The Code Nobody Dares to Touch

You know the one.

It has been in the codebase for three years. The person who wrote it left eighteen months ago. The comments are sparse, the variable names are cryptic, and the logic branches in ways that suggest the author was solving a problem that nobody alive at the company fully remembers. There is a test suite, technically, but it tests the happy path and nobody is confident it covers the things that would actually break.

When someone proposes changing it, the room gets quiet. Someone mentions that the last time it was touched there was a production incident. Someone else says it is probably fine the way it is. The proposal quietly dies. The code stays exactly as it was.

This pattern is so common that engineers have developed an entire vocabulary for it. Sacred code. The haunted module. The cursed function. Load-bearing spaghetti. The names are affectionate and anxious in equal measure, which captures the relationship the team has with it perfectly: they depend on it completely and they are afraid of it.

The thing about the code nobody dares to touch is not that it is old. Old code can be well-understood, well-tested, and perfectly safe to modify. The thing is that the knowledge required to understand it has decayed while the code has remained frozen. The code is a time capsule from a context that no longer exists, running in a present that has grown up around it.

And it is working, probably. For now.

How it forms

Sacred code does not arrive sacred. It earns the designation through a sequence of events that are individually ordinary and collectively produce something genuinely difficult.

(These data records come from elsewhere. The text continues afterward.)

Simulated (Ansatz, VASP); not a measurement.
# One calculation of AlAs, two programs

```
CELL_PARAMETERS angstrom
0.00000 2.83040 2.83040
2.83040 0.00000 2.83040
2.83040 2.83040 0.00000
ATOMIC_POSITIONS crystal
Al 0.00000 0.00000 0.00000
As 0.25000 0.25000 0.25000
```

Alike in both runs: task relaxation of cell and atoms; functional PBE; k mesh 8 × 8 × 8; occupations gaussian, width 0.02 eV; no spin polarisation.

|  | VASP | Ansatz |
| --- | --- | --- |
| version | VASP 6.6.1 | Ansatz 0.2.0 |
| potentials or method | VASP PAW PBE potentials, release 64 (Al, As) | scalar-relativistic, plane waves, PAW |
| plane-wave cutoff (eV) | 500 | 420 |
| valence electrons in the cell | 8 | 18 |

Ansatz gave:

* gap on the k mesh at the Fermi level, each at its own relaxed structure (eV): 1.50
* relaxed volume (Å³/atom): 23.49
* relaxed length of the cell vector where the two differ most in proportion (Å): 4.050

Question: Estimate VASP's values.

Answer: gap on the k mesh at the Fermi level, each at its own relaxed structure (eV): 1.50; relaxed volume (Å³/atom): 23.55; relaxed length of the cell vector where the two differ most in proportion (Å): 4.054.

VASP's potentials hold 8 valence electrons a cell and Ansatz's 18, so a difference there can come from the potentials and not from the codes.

A piece of logic gets written that is more complex than average. The complexity is justified at the time: the problem is subtle, the constraints are real, the author knows what they are doing. The code works. It goes into production.

The author moves on. Not necessarily to a different company. They move to a different area of the codebase, or get promoted, or take on more strategic work that pulls them away from the day-to-day details of this particular system. The code is no longer anyone’s primary responsibility. It is part of the general landscape that everyone relies on and nobody owns.

Time passes. The first developer who needs to change something adjacent to the sacred code reads it and finds it hard to follow. They make their change as carefully as possible, avoiding the parts they do not understand, and the change works. But the effort required to make that change was higher than it should have been, and the uncertainty about whether the change was truly safe was uncomfortable. They share this experience with the team. The code acquires a reputation.

The reputation changes how the next developer approaches it. They read it with the expectation that it is dangerous. They work around it more aggressively than they would if they were approaching it fresh, making changes that are technically unnecessary in order to avoid touching the thing they have been told to be careful about. The workarounds add complexity. The code that was hard to understand becomes harder.

Over time, the area around the sacred code becomes a zone of accumulated workarounds, all of them the result of developers trying not to touch the thing they were afraid of. The sacred code has become the gravity well around which a significant amount of incidental complexity orbits.

The superstition at the centre

There is a superstition inside most engineering teams that rarely gets named directly: touching the thing that works is how you make it stop working.

This superstition is not irrational. It has a basis in real experience. Systems do behave unexpectedly when complex code is modified without full understanding. Changes made with incomplete knowledge of a system do produce incidents. The correlation between touching something and breaking it is real enough to become a learned aversion.

The problem is that the superstition extends beyond the cases where it is justified. It applies to code that is genuinely well-understood and safe to modify. It applies to code that needs to change to accommodate new requirements. It applies to code that has known bugs that are not being fixed because fixing them requires the kind of engagement with the code that the superstition prohibits.

The team’s relationship with the code has shifted from technical to magical. The code works through means that are not fully understood. Interfering with it might disrupt whatever it is that makes it work. The appropriate response is reverence and distance.

This is not how good software gets maintained. It is how good software gradually becomes a liability.

# The archaeology of sacred code.
# What the comments actually say versus what they mean.

# "Don't touch this without talking to Sarah first."
# (Sarah left 14 months ago)

# "This handles the edge case from the 2023 incident."
# (Nobody remembers what the incident was or why this fixes it)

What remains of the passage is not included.